Hybridisation and shapes of molecules/unit-12

Hybridisation and Shapes of Molecules:

Hybridisation is the process of intermixing of the pure atomic orbitals of slightly different energies so as to distribute their energies resulting in the formation of new set of orbitals of equivalent energies and shape. The new orbitals formed as a result of hybridization are called hybrid or hybridized orbitals.

1) Sp³ Hybridisation:

To form four equivalent bonds, one 2s and three 2p-orbitals of carbon hybridise and form four new orbitals called sp³-hybrid orbitals.

The carbon atoms in alkanes involve sp³ hybridisation. As a result, the four bonds formed by each carbon atom are directed towards the corners of a regular tetrahedron. For example, in case of methane (CH₄), the carbon atom involves sp³ hybridisation and forms four sp³ hybrid orbitals. Each of these forms sigma bond by overlapping with 1s orbitals of hydrogen. The four bonds are directed towards the corners of a regular tetrahedron as shown below. The H—C—H bond angle in this molecule is 109.5°.

Fig: Shape of methane

In ethane (CH₃—CH₃) molecule, each carbon atom undergoes sp³ hybridisation. One of the four sp³ hybrid orbitals of one carbon atom overlaps axially with similar orbital of the other carbon atom to form C—C sigma bond. The remaining three hybrid orbitals belonging to both the carbon atoms overlap axially with the half- filled orbitals of hydrogen atoms to form C—H sigma bonds as shown below.

2) Sp² Hybridisation:

Alkenes are planar molecules and the carbon atoms of the C=C bond involve sp²hybridisation. Carbon atom has four unpaired electrons in the excited state. The three orbitals (one 2s and two 2p) get hybridised to form three sp²-hybrid orbitals leaving one 2p_z-unhybridised orbital.

For example in ethylene one sp² hybrid orbital of one carbon atom overlaps with sp² hybrid orbital of the other carbon atom to form C—C sigma bond. The remaining two sp²-hybrid orbitals of both the carbon atoms overlap with 1s-orbitals of two hydrogen atoms to form C—H sigma bonds. The unhybridised orbital participates in the formation of pi (π) bond.

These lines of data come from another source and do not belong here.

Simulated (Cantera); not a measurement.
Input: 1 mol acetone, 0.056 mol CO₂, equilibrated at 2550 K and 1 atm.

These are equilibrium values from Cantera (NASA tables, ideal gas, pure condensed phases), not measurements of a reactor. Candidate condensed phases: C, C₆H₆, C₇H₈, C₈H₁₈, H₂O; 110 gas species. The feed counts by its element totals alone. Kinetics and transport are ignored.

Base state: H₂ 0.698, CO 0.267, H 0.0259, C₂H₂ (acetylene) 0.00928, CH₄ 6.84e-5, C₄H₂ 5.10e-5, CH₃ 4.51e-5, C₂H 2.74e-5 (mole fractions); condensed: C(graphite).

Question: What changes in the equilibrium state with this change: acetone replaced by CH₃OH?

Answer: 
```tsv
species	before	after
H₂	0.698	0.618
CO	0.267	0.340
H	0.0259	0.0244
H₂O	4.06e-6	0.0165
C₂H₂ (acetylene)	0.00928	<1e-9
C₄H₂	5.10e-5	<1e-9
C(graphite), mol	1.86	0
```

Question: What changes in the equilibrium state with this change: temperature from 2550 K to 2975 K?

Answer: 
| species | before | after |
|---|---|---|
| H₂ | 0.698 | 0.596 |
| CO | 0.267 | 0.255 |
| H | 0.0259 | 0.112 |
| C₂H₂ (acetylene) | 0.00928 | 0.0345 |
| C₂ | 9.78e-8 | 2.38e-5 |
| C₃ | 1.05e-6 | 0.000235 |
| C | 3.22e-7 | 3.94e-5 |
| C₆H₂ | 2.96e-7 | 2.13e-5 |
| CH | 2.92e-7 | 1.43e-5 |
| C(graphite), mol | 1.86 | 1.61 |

Fig: Structure of ethylene

2) Sp-Hybridisation:-

The two carbon atoms constituting the triple bond are sp-hybridised. In this, carbon undergoes sp-hybridisation forming two sp-hybrid orbitals. The two 2p-orbitals (2p_y and 2p_z) remain unhybridised.

Fig: Structure of ethyne

For example, in the case of acetylene, one sp-hybrid orbital of one carbon atom overlaps with sp-hybrid orbital of the second carbon atom and forms C—C sigma bond. The remaining sp-hybrid orbital of each C-atom forms sigma bond with H-atom. Each of the unhybridised orbitals of one carbon atom forms π-bond with the second carbon atom so that there are two π-bonds in acetylene molecule. The structure of acetylene (ethyne) is shown above.

 Note:

i) Sigma (σ) bond is formed by end to end overlapping of bonding orbitals along the internuclear axis.

ii) Pi (π) bond is formed by the sidewise overlapping of the half filled atomic orbitals of bonding atoms.